Disclaimer. This is my first gun. I have never fired a powder actuated gun in my life until this one.
So on September 11, having sat on my newly minted PAL for a whole 24 hours, I drove out to my nearest Bass Pro (Niagara on the Lake) and purchased a Savage 64 F (.22 rifle semi-automatic, iron sights), a 350 pack of Federal .22 Ammo, and a small pack of CCI subsonic (which the customer service guy said may not operate the semi-auto mechanism properly – it worked fine). The subsonic is for rats inside the barn – where ricochets would pose a safety risk. One of the reasons I chose this to start with is the fact that it was made in Lakefield, Ontario – Savage acquired the Cooey company which was an Ontario born and bred gun manufacturer. The gun came with an additional trigger guard (cable type). I thought that was a nice touch. The price was $169.99 Canadian (I was pleasantly surprised that it was basically the same as the US price properly converted).
Once home (by about 6 pm), I checked it out thoroughly. I was initially taken by how small and light it seemed. I somehow expected something heavier – more forbidding. I glanced over the manual, loaded up the magazine (sturdy metal) with 10 rounds, and went outside. I live on 34 acres, so no one is going to complain about a few gun shots. I tried the subsonics, and they were really quiet. Sadly there were no rats about to target. They have become harder to spot since we have less food about for the birds which we have been losing so fast. I plinked a few targets, and then loaded up some federal rounds. I set up a political lawn sign I had lying around against a heavy wooden backstop across the yard, and sighted the gun in. At 10 yards I fired two groups of 5 about 1 1/2″ across shooting standing and from the knee. I set up a board about 4″ across and hit that first time at 50 yards. I added a can and a bottle, hit the can first shot, the bottle with one miss both at 50 yards, so I can say the gun is pretty accurate – and I am not too bad a marksman when sitting with the gun resting on the balcony. The light was getting bad so I stopped practicing and put the animals away for the night. In all I used up 10 rounds of subsonic and about 30 rounds of regular ammo.

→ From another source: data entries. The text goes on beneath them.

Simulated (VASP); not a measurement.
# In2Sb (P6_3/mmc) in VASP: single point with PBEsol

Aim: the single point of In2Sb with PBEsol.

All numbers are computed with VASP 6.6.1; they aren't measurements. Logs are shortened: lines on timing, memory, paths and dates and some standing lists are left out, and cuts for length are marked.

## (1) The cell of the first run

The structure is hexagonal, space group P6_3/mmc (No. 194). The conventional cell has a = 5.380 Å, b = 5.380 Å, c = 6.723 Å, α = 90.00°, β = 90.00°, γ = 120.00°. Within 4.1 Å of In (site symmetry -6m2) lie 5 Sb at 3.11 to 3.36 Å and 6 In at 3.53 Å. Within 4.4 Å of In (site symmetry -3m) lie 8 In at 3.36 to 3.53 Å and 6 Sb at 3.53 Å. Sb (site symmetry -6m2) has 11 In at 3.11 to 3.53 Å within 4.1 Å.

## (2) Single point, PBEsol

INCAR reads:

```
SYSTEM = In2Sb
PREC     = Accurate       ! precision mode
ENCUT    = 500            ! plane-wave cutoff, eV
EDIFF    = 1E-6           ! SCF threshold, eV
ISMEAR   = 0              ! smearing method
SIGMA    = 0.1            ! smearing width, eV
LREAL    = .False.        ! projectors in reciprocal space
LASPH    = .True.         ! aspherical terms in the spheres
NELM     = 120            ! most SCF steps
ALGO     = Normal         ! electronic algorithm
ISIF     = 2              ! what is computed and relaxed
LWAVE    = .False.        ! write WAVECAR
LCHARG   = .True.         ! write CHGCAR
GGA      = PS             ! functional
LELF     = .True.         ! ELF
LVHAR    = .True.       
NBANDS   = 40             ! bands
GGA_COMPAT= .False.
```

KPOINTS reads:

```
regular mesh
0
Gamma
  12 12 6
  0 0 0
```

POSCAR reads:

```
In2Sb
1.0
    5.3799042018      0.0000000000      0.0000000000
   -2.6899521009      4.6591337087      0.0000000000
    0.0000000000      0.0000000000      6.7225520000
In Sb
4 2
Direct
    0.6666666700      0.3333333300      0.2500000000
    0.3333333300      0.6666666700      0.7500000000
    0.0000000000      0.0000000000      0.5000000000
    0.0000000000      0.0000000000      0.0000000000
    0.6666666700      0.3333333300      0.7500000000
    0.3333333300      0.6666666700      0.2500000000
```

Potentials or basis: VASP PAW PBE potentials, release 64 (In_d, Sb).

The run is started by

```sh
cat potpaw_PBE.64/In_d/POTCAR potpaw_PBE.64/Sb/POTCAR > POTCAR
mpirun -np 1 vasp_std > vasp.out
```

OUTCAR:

I have largish hands, so the safety was no problem using my thumb, although it is a trifle stiff. I expect it will ease up over use. The trigger feels really smooth and light – I have nothing to compare it with, but I certainly found it easy and predictable. There was no recoil at all, and the noise was minimal to me (although the horses were a little disturbed). The ducks and chickens didn’t seem to care. In fact my crossbow has more kick – I find it hard to follow the flight of the bolt from the crossbow, but I could see the impact holes of the .22 bullets on the target. The bolt catch was a little weird at first – but once I got the hang of just pressing it in at the right spot, it was easy to open the chamber to check or for cleaning.
The front sight is perhaps a little large and for me obscures the target a bit too much. The rear sight is a simple notch which has a little elevator piece for range setting. Easy enough to use, but I didn’t change it from point blank for now. At some point I may transfer the optical sight I have on an air rifle and see how that performs.
The cable type gun lock was a little stiff to pass through the chamber and out through the magazine slot, but I was able to make it work, and it provides a great way to protect the gun while it is out of the safe.
The magazine seems sturdy, and I was able to load it reasonably easily – a little stiff perhaps but it is brand new. Following the instructions I easily disassembled the rifle – the barrel comes off with two allen-type screws. I reassembled it in about 5 minutes and was good to go.
So far, so good. I have no significant criticisms of the rifle, and for value for money I give it 10 out of 10.